You always have to look at your business as a business.

And all businesses need customers.

You can grow your customer base by word of mouth, advertising, and location.

However, for a business to grow by organically by word of mouth, you need to have something very spectacular to offer that will have your customers telling so many others, that new customers will beat a path to your door.

But if your business is also about repeat business, as opposed to one-off business, then your offer to those new customers has to be so compelling that people keep wanting to come back again and again and again.

In the early days of a business, you need to be offering something dramatically different to your competitors that helps create this endless procession of new customers.

Along with the word of mouth, which can be slow when the customer base is small, there also needs to be a significant injection of advertising and marketing to your proposed market base that screams:

“This business is different, and you need to come and see why!!”
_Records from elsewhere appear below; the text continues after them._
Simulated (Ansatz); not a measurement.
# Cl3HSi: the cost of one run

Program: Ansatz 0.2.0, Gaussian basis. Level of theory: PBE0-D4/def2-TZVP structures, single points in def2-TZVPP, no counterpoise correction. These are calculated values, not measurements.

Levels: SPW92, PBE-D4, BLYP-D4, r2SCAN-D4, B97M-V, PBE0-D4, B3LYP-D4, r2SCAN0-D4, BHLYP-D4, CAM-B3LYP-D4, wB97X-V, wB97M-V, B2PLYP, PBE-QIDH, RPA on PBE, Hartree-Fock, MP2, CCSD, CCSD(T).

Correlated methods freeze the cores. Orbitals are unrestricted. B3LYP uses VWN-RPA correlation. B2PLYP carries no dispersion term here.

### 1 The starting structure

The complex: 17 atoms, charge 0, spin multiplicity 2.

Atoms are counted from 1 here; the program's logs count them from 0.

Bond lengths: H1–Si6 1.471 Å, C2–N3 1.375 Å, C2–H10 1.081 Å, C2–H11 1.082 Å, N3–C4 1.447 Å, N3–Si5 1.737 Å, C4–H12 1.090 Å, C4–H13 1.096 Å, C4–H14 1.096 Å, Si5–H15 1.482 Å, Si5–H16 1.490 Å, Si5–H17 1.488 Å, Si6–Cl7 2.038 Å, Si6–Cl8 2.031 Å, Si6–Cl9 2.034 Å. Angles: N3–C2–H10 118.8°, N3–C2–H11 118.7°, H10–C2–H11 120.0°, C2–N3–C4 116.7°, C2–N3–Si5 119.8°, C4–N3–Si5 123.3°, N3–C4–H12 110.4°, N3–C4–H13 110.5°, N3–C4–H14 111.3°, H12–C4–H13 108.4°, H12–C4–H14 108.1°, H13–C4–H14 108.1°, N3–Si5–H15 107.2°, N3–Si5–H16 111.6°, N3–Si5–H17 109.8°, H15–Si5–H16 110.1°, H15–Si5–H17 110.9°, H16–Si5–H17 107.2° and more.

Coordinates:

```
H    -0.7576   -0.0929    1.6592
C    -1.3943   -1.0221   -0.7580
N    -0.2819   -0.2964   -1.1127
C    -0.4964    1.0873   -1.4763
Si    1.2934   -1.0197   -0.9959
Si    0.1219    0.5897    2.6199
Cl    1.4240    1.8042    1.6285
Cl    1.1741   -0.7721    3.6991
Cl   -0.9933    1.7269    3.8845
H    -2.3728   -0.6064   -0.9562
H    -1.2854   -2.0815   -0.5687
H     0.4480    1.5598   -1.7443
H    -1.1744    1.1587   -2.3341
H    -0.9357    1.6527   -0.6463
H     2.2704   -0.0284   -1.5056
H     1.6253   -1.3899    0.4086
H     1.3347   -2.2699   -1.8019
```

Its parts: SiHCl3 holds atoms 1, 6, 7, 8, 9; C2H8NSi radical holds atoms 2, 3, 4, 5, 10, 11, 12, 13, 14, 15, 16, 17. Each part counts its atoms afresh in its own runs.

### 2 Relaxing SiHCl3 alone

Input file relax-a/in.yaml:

If you have a long term commitment to the success of your business, then the investment of significant dollars in the initial marketing of your business will be returned in spades as your business grows and grows and grows.

However, if you treat your business as a hobby, or a part time venture, and you continually look for that Thursday night Powerball rescue to come along, or worse still, some unsuspecting wood duck for you to guiltlessly offload your millstone to, then your business will always flounder. 

And flounder.

Members of a golf club I know have been battling to sustain their club, which takes a certain amount of money each year just to remain operational.

What the club really needs is an injection of marketing funds, as well as some necessary minor cosmetic improvements around the clubhouse.

Everybody who comes to play at the club loves the course, it’s condition and it’s challenge.

But the lack of “interest” from the owner in building upon this is palpable.

A recent letter from the owner to the Club President echoed this disinterest:

“Dear Mr Club President,

I am sorry I cannot be with you.

As of today, there has been no “rescue package” that substantially reduces my company’s losses on your golf club to an acceptable level, nor a deal to buy the lease of the golf course. 

The owners of the adjoining hotel have no interest in selling the hotel or the land on which the golf course sits.

I would like to thank all the members who have helped with the course and clubhouse in these difficult times.  I understand fully that uncertainty is not the best news but I did state earlier this year that it was my company’s intention to close the course if there was no acceptable “rescue package” and that is still the situation.

The course will remain open for all of the January whilst we have further discussions and ideas.

I trust you and your families have a very merry Christmas.

Best wishes,
Mr Owner.

 Merry Christmas indeed.

In 1997, when I was unable to sell my dental practice for $160K, I sold my house and invested the equity from that house back in to the dental practice, with advertising and infrastructure, and in 2007 I was able to sell that dental practice for cash and shares that ended up totalling over $4M.

Putting my heart, and my money, into that business raised the collections of that dental practice from $423K in 1995 to $2.4M in 2007 and then to $3.2M in 2011… [I worked on in that practice as an associate for seven years following the sale.]

Relying totally on organic growth with no marketing is not a good strategy.

The right injection of marketing is the petrol that adds flames to your business’s fire.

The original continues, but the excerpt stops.